Do we really need const?
Bill Baxter
dnewsgroup at billbaxter.com
Sun Sep 16 23:36:35 PDT 2007
Bruce Adams wrote:
> charles Wrote:
>
>> Const is a god awful abomination that no language has gotten right,
>> the sooner its gotten rid of the better. No one I work with has
ever >> had a situation where const actually paid off.
>>
> As a seasoned C++ programmer I and my colleagues regularly use the
> c++ flavour of const with no problems. It may not be the best
> solution in the world but it works. I always found it a reasonably
> intuitive bit of syntactic sugar. That's not to say that we can't do
> better in D. I'd recommend reading Scott Meyers effective C++ books
> for a start. And perhaps we should review the deliberations that went
> into developing the C++ const system.
> By the way, what languages other than C++ have some kind of const
> mechanism? They've got to be worth a review too.
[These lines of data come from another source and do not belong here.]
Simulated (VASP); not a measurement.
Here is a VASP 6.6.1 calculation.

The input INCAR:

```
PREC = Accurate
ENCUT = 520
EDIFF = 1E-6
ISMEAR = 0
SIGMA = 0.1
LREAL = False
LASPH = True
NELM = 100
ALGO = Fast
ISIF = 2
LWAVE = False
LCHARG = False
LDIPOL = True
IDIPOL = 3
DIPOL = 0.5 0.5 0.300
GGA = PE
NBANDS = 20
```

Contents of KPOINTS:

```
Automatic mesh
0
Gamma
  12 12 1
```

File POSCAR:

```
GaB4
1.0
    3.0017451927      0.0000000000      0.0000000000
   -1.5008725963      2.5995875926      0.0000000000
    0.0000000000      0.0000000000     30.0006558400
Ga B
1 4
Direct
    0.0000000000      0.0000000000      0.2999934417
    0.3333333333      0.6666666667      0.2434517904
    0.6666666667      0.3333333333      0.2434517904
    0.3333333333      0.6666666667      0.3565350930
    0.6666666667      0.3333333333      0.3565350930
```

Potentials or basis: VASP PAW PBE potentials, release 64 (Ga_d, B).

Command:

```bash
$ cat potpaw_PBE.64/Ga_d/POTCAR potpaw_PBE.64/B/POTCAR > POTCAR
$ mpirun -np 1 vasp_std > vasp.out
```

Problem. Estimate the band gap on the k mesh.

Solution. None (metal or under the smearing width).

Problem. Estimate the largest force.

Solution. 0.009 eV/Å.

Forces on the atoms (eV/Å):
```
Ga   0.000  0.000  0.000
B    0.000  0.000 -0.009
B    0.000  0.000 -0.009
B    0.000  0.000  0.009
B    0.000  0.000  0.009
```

That's a very good point. *Are* there any others? Pascal seems to have
some form of it (http://www.gnu-pascal.de/gpc/const.html). Any Pascal
devotees out there care to comment? I managed to avoid ever learning
Pascal.
Anyway, if one asserts that const is a critical feature for "enterprise
code", yet there exist a large body of "enterprise code" written in
languages that don't have const, then we have a contradiction. It can't
be all that critical if lots of successful software projects get written
without it.
There's of course Java. Lots of enterprise software is written in Java,
and yet Java does not have const.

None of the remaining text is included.